The UN and the US are about to pass up their best chance to halt the bloodshed in Israel-Palestine. The UN needs to increase its role, but the US is forcing it to scale back. Rather than deploying an armed protection force with a defined political mission, the UN is being limited to an unarmed observer team whose goals are far from clear. Such proposals misdiagnose the problem and may even make matters worse.

The current conflict is a political crisis not a security crisis. But Israel and the US persist in framing the situation as street riots rather than as an uprising against foreign occupation. This is like the Chinese government which still views the Tiananmen Square massacre as a case of poor crowd control--a few tanks with faulty brakes and some students that got in the way.

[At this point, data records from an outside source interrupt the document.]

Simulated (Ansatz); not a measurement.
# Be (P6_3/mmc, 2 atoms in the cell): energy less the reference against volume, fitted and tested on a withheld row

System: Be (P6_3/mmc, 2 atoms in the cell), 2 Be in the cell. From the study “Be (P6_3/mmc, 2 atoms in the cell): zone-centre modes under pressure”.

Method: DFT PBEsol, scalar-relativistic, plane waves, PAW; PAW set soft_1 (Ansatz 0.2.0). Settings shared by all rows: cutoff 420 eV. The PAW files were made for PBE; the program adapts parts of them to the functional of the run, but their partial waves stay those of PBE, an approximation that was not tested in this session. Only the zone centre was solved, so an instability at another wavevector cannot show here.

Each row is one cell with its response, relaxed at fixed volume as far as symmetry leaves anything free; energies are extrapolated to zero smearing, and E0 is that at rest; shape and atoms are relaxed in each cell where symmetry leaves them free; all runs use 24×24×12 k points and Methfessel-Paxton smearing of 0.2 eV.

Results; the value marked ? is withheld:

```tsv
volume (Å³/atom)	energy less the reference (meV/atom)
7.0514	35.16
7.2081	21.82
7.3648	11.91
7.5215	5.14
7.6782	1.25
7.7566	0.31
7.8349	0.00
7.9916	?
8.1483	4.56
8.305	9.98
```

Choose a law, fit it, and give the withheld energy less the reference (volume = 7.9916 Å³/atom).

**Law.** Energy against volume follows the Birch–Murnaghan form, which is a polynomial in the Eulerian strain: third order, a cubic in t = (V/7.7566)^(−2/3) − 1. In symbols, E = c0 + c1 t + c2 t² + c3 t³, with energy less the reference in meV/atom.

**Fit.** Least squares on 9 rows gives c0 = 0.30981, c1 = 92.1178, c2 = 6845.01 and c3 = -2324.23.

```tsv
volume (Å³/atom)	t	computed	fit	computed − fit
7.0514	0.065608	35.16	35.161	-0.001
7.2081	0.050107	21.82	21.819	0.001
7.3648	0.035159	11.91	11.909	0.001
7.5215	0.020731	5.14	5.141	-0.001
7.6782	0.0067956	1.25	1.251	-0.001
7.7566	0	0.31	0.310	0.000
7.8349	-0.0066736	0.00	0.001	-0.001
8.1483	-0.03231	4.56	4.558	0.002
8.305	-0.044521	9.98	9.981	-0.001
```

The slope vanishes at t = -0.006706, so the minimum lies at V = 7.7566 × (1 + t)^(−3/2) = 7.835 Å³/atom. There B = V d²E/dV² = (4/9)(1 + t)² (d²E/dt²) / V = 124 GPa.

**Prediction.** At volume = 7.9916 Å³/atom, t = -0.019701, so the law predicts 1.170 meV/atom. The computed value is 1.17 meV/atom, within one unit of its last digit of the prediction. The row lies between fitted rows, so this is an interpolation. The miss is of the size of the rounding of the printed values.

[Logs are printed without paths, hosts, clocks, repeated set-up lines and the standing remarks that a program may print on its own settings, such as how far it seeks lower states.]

The Palestinians want their land back. They are sending a clear message that the peace process must be based on long-established principles of international law, but the US is not listening. Fearful of losing its monopoly on Middle East diplomacy, the US is watering down the international peacekeepers proposals. Only with hands untied can the UN address the fundamental political causes of the recent explosion.

The Oslo process is dead. It promised an end to the occupation. Instead it produced 50,000 new settlers and 1,000 more Palestinian homes bulldozed. It pledged a sovereign Palestinian state but left all infrastructure (electricity, telecommunications, gas, water) in Israeli hands. The Oslo formula provided land in pieces not land for peace. The Palestinian state it proposed was an archipelago with no free internal passage and surrounded by a sea of Israeli settlements, bypass roads and military checkpoints. Its no surprise the Camp David talks collapsed. The Palestinians demanded their home back, and Israel offered rooms for rent with police stationed in every hallway.

The Israelis want and deserve security. But to get it they must establish clear and just borders. Expanding settlements make that impossible. Each new settler planted in Palestinian territory requires Israel to deploy a fleet of soldiers around him, pulling the Israeli army further and further away from their own land. To increase security for all, the UN must help implement Israels withdrawal to its 1967 borders. That means an international force with teeth and a clear political mandate.

The Israeli government must end the economic inducements for settlers to move into the Palestinian territories. These inducements violate international law as well as the Oslo agreements in which Israel agreed to freeze settlements. Last year, the Israeli organization Peace Now released a poll indicating that 53% of West Bank settlers had moved to the occupied territories for non-ideological reasons: cheap housing, great views and income tax rebates. Nearly 34% of the settlers were prepared to evacuate in return for reasonable compensation. The UN and the US must facilitate this withdrawal.

The case of Hebron is informative. Over 2000 Israeli soldiers guard 400 militant settlers planted in the center of this Palestinian town. In 1994, an Israeli settler killed 29 Palestinians. By 1997, tensions had mounted again and the UN deployed an observer team in Hebron. Unarmed and lacking a clear mission, this UN team has submitted numerous reports but done little else. The settlement continues to grow, and in the last two months at least 19 Palestinians have died in Hebron. Two weeks ago it was reported that Hebron settlers opened fire on the convoy of Mary Robinson, UN High Commissioner for Human Rights.

The Palestinians do not need observers, they need protectors. Had the UN sent only observers to East Timor, those massacres would still be occurring. Israel is in flagrant violation of international law. The settlements are expanding and the killing is accelerating. With the crime still in progress, the UN must dispatch a cops not photographers to the scene.